When Walters ordered the foundation to propose a “plan of action” to cut salary overhead, the foundation responded with a report arguing that Schlosser’s salary and benefits are within the range of those paid to CEOs of similarly sized nonprofits. The 2009 report was done by Compensation Resources of Upper Saddle River, N.J.
Walters disagrees and says Schossler’s bottom line reveals a “disparity” compared to other non-profits that provide similar services for the state.
“There is no way that over the past couple of years you can have the level of executive compensation rise without seeing a reduction in services,” Walters said in an interview.
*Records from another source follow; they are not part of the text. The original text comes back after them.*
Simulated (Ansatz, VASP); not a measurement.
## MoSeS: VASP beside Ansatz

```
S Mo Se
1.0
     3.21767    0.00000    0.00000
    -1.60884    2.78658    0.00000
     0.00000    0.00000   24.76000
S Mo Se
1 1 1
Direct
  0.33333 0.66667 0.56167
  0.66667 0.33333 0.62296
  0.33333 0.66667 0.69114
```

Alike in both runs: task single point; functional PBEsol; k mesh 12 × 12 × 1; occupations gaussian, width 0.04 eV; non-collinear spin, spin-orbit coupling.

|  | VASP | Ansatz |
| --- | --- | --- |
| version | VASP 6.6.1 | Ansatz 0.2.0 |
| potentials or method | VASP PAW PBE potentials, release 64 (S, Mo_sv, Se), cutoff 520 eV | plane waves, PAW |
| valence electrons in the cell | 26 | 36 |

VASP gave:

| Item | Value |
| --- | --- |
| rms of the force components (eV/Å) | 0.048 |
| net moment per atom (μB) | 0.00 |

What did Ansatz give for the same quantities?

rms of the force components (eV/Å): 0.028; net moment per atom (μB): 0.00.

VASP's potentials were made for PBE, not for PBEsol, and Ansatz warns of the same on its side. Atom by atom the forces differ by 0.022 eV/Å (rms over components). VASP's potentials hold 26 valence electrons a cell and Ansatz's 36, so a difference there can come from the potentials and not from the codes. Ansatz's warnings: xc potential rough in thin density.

Walters has directed the state agency to retool how it works. A big part of that exercise, called the “Roadmap to System Excellence,” is a review of contracts with private vendors, which make up about two-thirds of the agency’s budget.
In the Roadmap plan, Walters proposes ending contracts for aftercare services with vendors like the White Foundation and replace them with state oversight by juvenile probation officers, which she says will save nearly $12 million.
Schossler says that would be a serious mistake and a step backward to the days when juvenile justice was mostly about protecting state jobs.
“This is a hell of a way to do business, throwing me under the bus,” Schossler said of Walters’ criticism.
The foundation opposes the elimination of its funding under Walters’ reorganization proposal.
For now, Schossler makes no apologies for his pay and benefits package.
“If there’s something wrong here, I’m sure my board will fix it, but there’s nothing wrong here,” Schossler said. “If anything, my board thinks I’m underpaid.”